Accidental Breeding – Who’s Ultimately Responsible?


It could be difficult for some horse owners to find an attorney to represent them. "Plaintive attorneys," explains Evans, "usually work on a contingency basis, meaning they don't get paid unless you get a verdict or settlement, then they get a cut out of that. So unless you have a pretty good horse and are going to get a pretty good settlement, it would be hard to find an attorney, because they're not interested unless they're going to get some money."

Those who do seek legal representation may turn to their family lawyer; even though the lawyer may not be versed in equine matters, he or she can provide suitable representation because the court action would be like that of any other business action. "You don't necessarily have to have somebody who has a great deal of expertise in equine law," Pontious says. "The lawyer might have to do a little bit of research, but most attorneys do a little research at some point in their representation of a client, anyways."

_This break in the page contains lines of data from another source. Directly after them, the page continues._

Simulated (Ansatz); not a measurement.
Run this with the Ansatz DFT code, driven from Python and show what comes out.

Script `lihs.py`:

Alternatively, you could call your local bar association to see if there is a practitioner listed with some expertise in equine law. Ask for referrals from the owners of large training stables, equestrian facilities, or breeding barns, or from members of the local exhibitors, horse owners, or breeders associations.

Take the Money and Run

Going to court and even winning your case is no guarantee that the court will be generous in awarding damages. It could be very difficult to prove what your losses are.

"The courts never award speculative damages, meaning that you're guessing what you would have lost in the future, because you have no background to show what you normally earn with that horse," Evans says. "But if it was a racehorse or a show jumper that was earning money on the circuit and had already established a record, then you could say, for example, that for the past three years this mare had been earning this much. The same for a stallion, too, if he was injured."

A broodmare case could be a little tricky. "The court could say, 'We don't know what could happen. Maybe the baby will be fine and you can sell it. If you had bred the mare to another stallion, maybe the mare would have miscarried with that breeding. The court would think it is speculative for you to say that if you had bred the mare to the fancy stallion that you would have had an expensive foal," Evans says.

As for damages for a regular horse without an earning history, it probably would be just a loss of use. "What a judge or jury awards would almost be a roll of the dice," Evans adds.